I attended KubeCon + CloudNativeCon North America 2022 in Detroit, and it was a quite enjoyable conference with many interesting topics surrounding CI/CD, DevOps, observability, service mesh, and security. If you aren't familiar with the conference, it centers around the open source projects that are part of the Cloud Native Computing Foundation (CNCF), the biggest of which is Kubernetes.
As of this conference, there are well over 100 projects that are part of the CNCF:
- 18 "Graduated" (most mature)
- 37 "Incubating" (mature enough to be used in production)
- 83 "Sandbox" (least mature)
Some of the sessions I most enjoyed are detailed below. The CNCF has posted all of the sessions on their YouTube Channel if anything below piques your interest.
Backstage: Shaping the future of the developer experience
Backstage is an open platform for building developer portals. Spotify created the project and donated it to the CNCF and is currently "Incubating". Here's a quick demo/pitch video that helps explain why it would be useful.
This looks like a great tool that can not only be used for onboarding new engineers or applications, but also as a central portal for basically everything that engineers do on a day-to-day basis. One example they showed in a demo was a portal to create a new application based on a template (for example, a React application or a Spring Boot application). The portal pulls down skeleton files, creates a GitHub repo, and registers it in a software catalog. This could be used to quickly scaffold CI/CD configurations, such as Kubernetes or Helm configurations.
There are many community plugins available. If you don't see one you need, you can write your own!
Don't be greedy - Right size your Kubernetes cluster with Prometheus
This was a great session on a process to determine the right resource allocation to set on deployment. Although the monitoring tool used in the session was Prometheus, you can apply the same concepts using any application performance monitoring tool.
Benefits of right-sizing resources:
- Gain a better understanding of the application
- Unravel hidden problems in the application that were masked by the high resource availability
- Make the most of the resources
- Save some money
One of the slides in the session mentioned "Pod Eviction" when limits were set too high, but they didn't go into detail. So, I got curious and Googled the topic and found a great article that was written by the same company where the presenters were from (Sysdig).

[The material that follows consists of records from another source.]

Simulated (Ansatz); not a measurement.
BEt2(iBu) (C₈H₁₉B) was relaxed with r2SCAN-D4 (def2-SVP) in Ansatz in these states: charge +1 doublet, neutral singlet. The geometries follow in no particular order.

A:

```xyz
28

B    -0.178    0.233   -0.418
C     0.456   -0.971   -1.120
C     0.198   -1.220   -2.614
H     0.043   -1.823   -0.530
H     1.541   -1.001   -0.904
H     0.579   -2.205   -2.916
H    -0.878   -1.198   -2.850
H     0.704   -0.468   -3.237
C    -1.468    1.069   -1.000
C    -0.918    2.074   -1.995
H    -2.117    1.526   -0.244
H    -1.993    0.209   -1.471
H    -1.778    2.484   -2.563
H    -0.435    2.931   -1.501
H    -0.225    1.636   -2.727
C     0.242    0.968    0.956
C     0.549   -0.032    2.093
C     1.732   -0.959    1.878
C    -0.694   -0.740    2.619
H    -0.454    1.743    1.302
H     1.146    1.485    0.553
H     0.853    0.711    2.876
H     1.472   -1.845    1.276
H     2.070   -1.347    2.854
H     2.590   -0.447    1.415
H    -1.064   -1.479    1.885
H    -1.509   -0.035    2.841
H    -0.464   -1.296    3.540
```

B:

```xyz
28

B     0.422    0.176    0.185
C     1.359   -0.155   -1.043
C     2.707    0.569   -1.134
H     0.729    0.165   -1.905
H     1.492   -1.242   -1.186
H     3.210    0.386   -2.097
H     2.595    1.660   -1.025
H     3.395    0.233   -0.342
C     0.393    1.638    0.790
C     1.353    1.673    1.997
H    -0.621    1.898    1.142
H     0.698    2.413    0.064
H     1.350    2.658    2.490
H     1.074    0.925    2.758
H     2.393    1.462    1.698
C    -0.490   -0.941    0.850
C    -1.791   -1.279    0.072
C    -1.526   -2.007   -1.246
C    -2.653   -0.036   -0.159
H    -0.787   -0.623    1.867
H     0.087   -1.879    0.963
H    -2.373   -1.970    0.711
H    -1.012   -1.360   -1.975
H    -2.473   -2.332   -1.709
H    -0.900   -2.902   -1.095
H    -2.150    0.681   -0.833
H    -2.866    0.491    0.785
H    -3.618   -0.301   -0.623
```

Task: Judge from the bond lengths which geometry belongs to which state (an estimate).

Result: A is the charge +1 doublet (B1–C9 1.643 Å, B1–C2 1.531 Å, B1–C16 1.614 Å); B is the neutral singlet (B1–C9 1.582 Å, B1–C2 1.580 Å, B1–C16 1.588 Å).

It's definitely worth a read for a deeper dive into how Kubernetes classifies pods and handles evictions: Understanding Kubernetes Evicted Pods.
The article mentions the three QoS classes which were also talked about in the session:
- Guaranteed which sets memory and CPU limits for all containers and is unlikely to be evicted
- Burstable which applies to at least one container and sets limits on either memory or CPU and is less likely to evicted
- BestEffort which does not set CPU or memory limits and is most likely to be evicted
The process they laid out for right-sizing had the following high-level steps:
- Monitor/Calculate - get baselines, create graphs showing average usage and percentage of unused memory (Memory Requested - Memory Usage / Memory Requested)
- Resize - using info from unused memory, downsize the requests
- Monitor/Tweak - repeat as needed
Istio today and tomorrow: Sidecars and beyond
Istio is a service mesh that has been around for a few years and is quite mature at this point. However, it was just accepted into the CNCF as "Incubating" in September 2022.
Istio traditionally worked via a sidecar container which was an Envoy proxy that intercepts all ingress/egress network traffic. Recently, a "side-car-less" Ambient mesh was announced that operates with a waypoint proxy (per service account or namespace) instead of a sidecar proxy to address some of the challenges with sidecars:
- Requires injection
- Startup/shutdown sequence between app containers and sidecars
- Sidecar upgrades require restarting applications
- Not supported for jobs
- Incremental adoption not possible
- Overprovision of resources
Incremental adoption will be easier with the Ambient mesh. For example, you could adopt just Layer 4 security (mTLS) but not Layer 7 if you wanted to maintain your own JWT Layer 7 security.
JWT claim-based routing is a new feature recently released which sounded quite interesting.
Knative: More than just serverless containers
Knative is a platform-agnostic solution for running serverless deployments.
Why use it? Knative simplifies application development and deployment, which reduces developer toil and cognitive overhead.
There are three supported patterns for Knative:
- Serving - request-driven compute that can scale to zero - Sample Spring Boot implementation
- Eventing - declarative, event-driven applications that can hook into Kafka, RabbitMQ
- Functions - even more simple. Write small amount of code and the framework will wrap an HTTP server around it and build a container image. Functions support templates in the following languages/frameworks: Node.js, Python, Go, Quarkus, Rust, and TypeScript.
Writing reliable, scalable, fault-oblivious code on K8s the easy way
This session centered around using Dapr which is short for Distributed Application Runtime. Dapr isn't considered a service mesh, but it seems to provide many of the same capabilities.
The framework has the following features which you can selectively implement:
- service discovery
- service invocation resiliency
- secure transport (mTLS)
- message broker integration (message guarantee)
- distributed lock management
- state management
- secrets management
Dapr relies on a sidecar running in the same pod as an application using it. The application communicates with the sidecar, and the sidecar takes care of the concerns.
Dapr does require an operator to inject the sidecar as detailed in the Kubernetes Overview, so trying to use it would require cluster admin privileges. The Service Discovery component offers three different flavors of Name resolution including HashiCorp Consul, Native Kubernetes DNS, or mDNS.
In addition to the sessions from above, I came away with a few other key takeaways from the conference:
Having a service mesh is a no-brainer for service discovery, observability, increased security, and reliability.
The chaos engineering landscape is also getting more entries into the space. Chaos Mesh and Litmus are worth evaluating.
Engineers should consider ways to minimize the attack surface (for example, remove bash shell). When engineers need to debug, look at using ephemeral debug containers.